This is a cache of https://www.elastic.co/search-labs/blog/efficient-bitwise-matching-in-elasticsearch. It is a snapshot of the page at 2024-10-24T00:28:07.987+0000.
Efficient bitwise matching in Elasticsearch - Search Labs

Efficient bitwise matching in Elasticsearch

Explore six approaches to encoding and matching binary data in Elasticsearch, including terms encoding (my preferred approach), boolean encoding, sparse bit position encoding, integer encoding with exact matching, integer encoding with scripted bitwise matching, and integer encoding with ESQL for bitwise matching, with practical examples and use cases.

Introduction

Binary encoding is an important technique in modern applications, especially in areas like IoT device monitoring, where vast amounts of binary sensor data or operational flags are continuously processed. Efficiently managing and searching through such data is essential for real-time analytics and decision-making. To achieve this, bitwise matching is a powerful tool for filtering based on binary values, allowing for precise data extraction. With the right data modeling, Elasticsearch not only supports bitwise matching but can do so with high performance.

At the time of writing this article, Elasticsearch doesn’t have a native operator for bitwise matching, and lucene doesn’t directly support bitwise matching. To overcome this limitation, this article presents six approaches for binary encoding and bitwise matching in Elasticsearch: terms encoding (my preferred approach), boolean encoding, sparse bit position encoding, integer encoding with exact matching, integer encoding with scripted bitwise matching, and integer encoding with ESQL for bitwise matching.

Terms encoding

Using terms for binary representation leverages Elasticsearch’s optimized term-based queries. This method involves representing each bit as a term which is stored in a keyword field.
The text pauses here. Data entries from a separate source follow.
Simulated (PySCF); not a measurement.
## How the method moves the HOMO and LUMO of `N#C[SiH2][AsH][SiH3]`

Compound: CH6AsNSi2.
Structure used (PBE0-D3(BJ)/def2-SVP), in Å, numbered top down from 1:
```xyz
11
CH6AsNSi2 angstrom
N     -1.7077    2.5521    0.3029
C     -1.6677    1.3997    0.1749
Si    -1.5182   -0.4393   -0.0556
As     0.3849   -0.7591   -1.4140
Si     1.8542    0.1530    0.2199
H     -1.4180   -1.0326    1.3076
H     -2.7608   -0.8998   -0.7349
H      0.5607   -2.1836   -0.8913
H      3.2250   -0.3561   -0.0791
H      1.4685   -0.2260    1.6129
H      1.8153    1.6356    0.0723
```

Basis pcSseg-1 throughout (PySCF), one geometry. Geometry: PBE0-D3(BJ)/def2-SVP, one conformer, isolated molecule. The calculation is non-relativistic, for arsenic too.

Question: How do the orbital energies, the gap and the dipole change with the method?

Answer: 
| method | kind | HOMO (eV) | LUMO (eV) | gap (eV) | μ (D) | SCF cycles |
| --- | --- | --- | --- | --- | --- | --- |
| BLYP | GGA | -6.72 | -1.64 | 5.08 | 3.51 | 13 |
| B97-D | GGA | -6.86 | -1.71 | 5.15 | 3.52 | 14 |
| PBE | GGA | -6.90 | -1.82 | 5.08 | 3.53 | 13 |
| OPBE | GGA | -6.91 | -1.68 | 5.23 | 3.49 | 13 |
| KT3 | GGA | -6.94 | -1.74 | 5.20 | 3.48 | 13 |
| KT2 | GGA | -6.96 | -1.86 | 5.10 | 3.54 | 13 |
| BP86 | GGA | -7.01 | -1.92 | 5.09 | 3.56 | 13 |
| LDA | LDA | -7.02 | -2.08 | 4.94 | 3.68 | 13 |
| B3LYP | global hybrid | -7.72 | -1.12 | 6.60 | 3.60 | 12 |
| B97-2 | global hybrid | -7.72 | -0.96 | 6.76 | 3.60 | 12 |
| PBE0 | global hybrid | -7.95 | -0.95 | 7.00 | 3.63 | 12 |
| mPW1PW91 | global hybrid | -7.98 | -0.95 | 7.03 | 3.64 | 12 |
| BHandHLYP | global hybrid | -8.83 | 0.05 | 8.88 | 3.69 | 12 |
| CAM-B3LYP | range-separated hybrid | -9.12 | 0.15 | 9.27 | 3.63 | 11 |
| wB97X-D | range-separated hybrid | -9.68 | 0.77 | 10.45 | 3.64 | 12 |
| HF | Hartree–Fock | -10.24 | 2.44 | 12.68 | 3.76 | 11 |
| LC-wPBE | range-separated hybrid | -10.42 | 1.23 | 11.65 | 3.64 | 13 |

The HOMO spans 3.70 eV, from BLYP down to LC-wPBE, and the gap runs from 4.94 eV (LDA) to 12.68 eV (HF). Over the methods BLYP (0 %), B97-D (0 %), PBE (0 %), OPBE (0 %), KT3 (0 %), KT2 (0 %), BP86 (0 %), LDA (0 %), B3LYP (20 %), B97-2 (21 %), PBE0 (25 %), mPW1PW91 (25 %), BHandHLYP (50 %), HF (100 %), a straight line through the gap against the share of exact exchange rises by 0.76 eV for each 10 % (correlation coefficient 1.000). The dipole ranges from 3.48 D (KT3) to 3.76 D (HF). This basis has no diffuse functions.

Advantages of Terms Encoding

The terms-based approach allows for Elasticsearch to make use of optimized data structures, resulting in efficient querying even for large datasets. Additionally, this method scales well in situations where different combinations of bits need to be queried frequently, as each bit is treated as an independent entity that can be indexed and searched.

Disadvantages of Terms Encoding

This method requires that data is pre-processed to get it into the terms encoding format before storing it in Elasticsearch. Additionally bitwise queries would have to be constructed as a series of terms matches as demonstrated below. Furthermore, because each binary sequence is represented by multiple terms, this will likely occupy more storage than an integer representation would require.

Setting up the environment for terms encoding

Define the mapping for keyword representation:

PUT test_terms_encoding
{
 "mappings": {
   "properties": {
     "terms_encoded_bits": {
       "type": "keyword"
     }
   }
 }
}

Indexing documents with terms encoding

Index documents with their binary bit representations:

POST test_terms_encoding/_doc/1
{
 "terms_encoded_bits": ["b3=0", "b2=1", "b1=1", "b0=0"] // binary 0110
}
POST test_terms_encoding/_doc/2
{
 "terms_encoded_bits": ["b3=1", "b2=0", "b1=1", "b0=0"] // binary 1010
}

Querying using terms encoding

To query documents where b3 is true, and b0 is false (i.e the doc where _id=2 above)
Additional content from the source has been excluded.